Friday 7 July 2017

Batted ball analysis - ballpark factors

I am currently reading George Will's Men at Work, and at some point it mentions how hitters' successes are influenced by, or depending on, the ballparks they play the majority of their games in. It made me wonder how many of the homeruns (HRs) batters hit in a specific ballpark, would be HRs in the other parks as well. I created a dashboard in Tableau to visualize this concept, and this post is about how I did it.

DATA
Scope: To keep the size of the data sources somewhat manageable, I used 2017 season data from March until June.

Batted balls: I used Baseball Savant for batted ball data (see my previous post on how to get Baseball Savant data into Tableau), which I filtered to records with Type = "X" (batted balls only) and the Distance column could not be Null, as a value is required for the analysis.

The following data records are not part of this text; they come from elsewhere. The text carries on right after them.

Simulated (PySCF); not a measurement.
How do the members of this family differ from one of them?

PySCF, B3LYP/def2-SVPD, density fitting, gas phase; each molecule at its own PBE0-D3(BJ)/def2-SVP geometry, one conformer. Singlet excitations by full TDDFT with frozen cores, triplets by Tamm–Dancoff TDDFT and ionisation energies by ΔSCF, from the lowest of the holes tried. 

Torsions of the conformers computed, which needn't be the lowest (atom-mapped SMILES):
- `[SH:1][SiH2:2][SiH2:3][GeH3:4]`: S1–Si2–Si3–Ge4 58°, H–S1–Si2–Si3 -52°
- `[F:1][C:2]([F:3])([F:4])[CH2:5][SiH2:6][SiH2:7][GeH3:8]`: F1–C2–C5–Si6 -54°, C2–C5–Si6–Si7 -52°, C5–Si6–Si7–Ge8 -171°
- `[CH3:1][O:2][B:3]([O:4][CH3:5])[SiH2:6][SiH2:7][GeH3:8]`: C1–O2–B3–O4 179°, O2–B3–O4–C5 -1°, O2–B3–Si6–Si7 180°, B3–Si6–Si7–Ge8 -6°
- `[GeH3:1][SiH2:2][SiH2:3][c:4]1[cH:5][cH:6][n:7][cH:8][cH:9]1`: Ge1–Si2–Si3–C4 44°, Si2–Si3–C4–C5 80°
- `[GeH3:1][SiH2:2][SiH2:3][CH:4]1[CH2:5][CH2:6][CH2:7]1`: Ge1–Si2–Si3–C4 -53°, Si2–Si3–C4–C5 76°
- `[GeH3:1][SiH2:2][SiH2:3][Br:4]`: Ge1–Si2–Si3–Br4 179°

Ball park dimensions: I used the general park dimensions from Andrew Clem's website. Although this is limited to LF, LC, CF, RC and RF is give a generic sense of the ballpark, that would have to be good enough for my analysis. At some point I want to refine these dimensions by calculating the spray / horizontal angle for every dimension change but then to be really accurate I would also have to consider the wall height, so for now I accepted the general dimensions as a starting point. Here are all ballpark outlines based on these assumptions, with Fenway park highlighted:

I divided the field in 4 areas (L/RF, LC, RC, CF) of 22.5 degrees, and split the LF and RF (to 11.25 deg. each). I then assigned the provided values to the specific field zones resulting in the outline per ballpark, as shown on the right.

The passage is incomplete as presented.